Wednesday, June 15, 2005

The Beatitudes, pt.2

Matthew 5:1-12

Seeing the crowds, He went up on the mountain, and when He sat down His disciples came to Him. And He opened His mouth and taught them, saying:
"Blessed are the poor in spirit, for theirs is the kingdom of heaven.
"Blessed are those who mourn, for they shall be comforted.
"Blessed are the meek, for they shall inherit the earth.
"Blessed are those who hunger and thirst for righteousness, for they shall be satisfied.
"Blessed are the merciful, for they shall obtain mercy.
"Blessed are the pure in heart, for they shall see God.
"Blessed are the peacemakers, for they shall be called sons of God.
"Blessed are those who are persecuted for righteousness' sake, for theirs is the kingdom of heaven.
"Blessed are you when men revile you and persecute you and utter all kinds of evil against you falsely on my account. Rejoice and be glad, for your reward is great in heaven, for so men persecuted the prophets who were before you."

Last week we looked at the first three of these beatitudes. In my mind, they seem like they could be divided up into categories. The first three are our attitude: an attitude of humility--being poor in spirit; an attitude of sincerity--being true in our emotions; and an attitude of meeknessness--being gentle and kind to others before yourself.

This week, the three beatitudes we're going to look at could be considered our virtues. They deal more specifically with our relationship and obedience to God. Hungering and thirsting for righteousness; showing mercy; and being pure. Last week we noted that Jesus' statements are often paradoxical. This week, these three seem a lot more straightforward. So let's look at them.
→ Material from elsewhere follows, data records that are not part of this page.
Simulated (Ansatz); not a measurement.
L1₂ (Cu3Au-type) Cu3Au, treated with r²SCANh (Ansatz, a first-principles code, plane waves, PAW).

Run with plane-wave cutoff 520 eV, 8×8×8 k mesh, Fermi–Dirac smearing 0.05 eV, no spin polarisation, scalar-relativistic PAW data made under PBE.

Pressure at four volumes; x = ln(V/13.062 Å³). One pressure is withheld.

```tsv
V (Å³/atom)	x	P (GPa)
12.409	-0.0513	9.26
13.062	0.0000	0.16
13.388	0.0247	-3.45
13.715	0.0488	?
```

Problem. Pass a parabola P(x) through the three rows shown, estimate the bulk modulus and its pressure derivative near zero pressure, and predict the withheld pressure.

Blessed are those who hunger and thirst for righteousness, for they shall be satisfied.
What does it mean to hunger and thirst for righteousness? Righteousness is that quality of life, where what we do is what God wants us to do, or as the cliché goes, "What would Jesus do?" To be righteous is to live a life as close to the Heart of Jesus as we can. While it's incredibly hard to do, we can know that it is not us alone who do it, but Christ Himself, living within us, helps us to live righteously.

But it is not an automatic thing. We have to do our part, co-operating with the Grace that God gives us. We must also have a desire for His righteousness. Jesus compares this desire to a hunger or a thirst. I remember working a few summers on a nursery. (That's a tree farm, for those of you who are suddenly thinking I'd be a good baby-sitter!) During those summers there were days of blistering heat, and working out in the sun for 10 to 12 hours really made me appreciate the goodness of pure, cold water! There was one day I came home rather sick due to a lack of water. This is the kind of hunger, the kind of thirst, that Jesus is referring to here. He wants us to realise that a righteous life is something we truly cannot live without!

Psalm 42 begins by saying, "As the deer pants for the water, so my soul longs after You, O God." Just like the deer, who has been running through the woods all day, has panted to drink at a stream of water, that is the desire that we need to have to see God's face! Jesus calls us blessed when we hunger and thirst for righteousness, saying that those who do shall be satisfied. Later on in His same sermon, the great "Sermon on the Mount," Jesus has this to say: "But seek first His kingdom and His righteousness, and all these things shall be yours as well" (Matthew 6:33). When we seek God's Kingdom and righteousness in our own lives, not only will He satisfy us with righteousness, but He will look after our other needs as well. As Father Watters loves to say, "I have everything I need, and even a few things that I want, as well!"

Blessed are the merciful, for they shall obtain mercy.
Jesus is teaching us here not merely of the value of forgiveness, but the actual necessity. If we want to gain forgiveness, if we want to gain God's mercy, we need to be willing to show that mercy to others. When we pray the Our Father, we say, "And forgive us our trespasses, as we forgive those who trespass against us." When Jesus taught His disciples that prayer, immediately afterward, He said, "For if you forgive men their trespasses, your heavenly Father also will forgive you; but if you do not forgive men their trespasses, neither will your Father forgive your trespasses" (Matthew 6:14-15).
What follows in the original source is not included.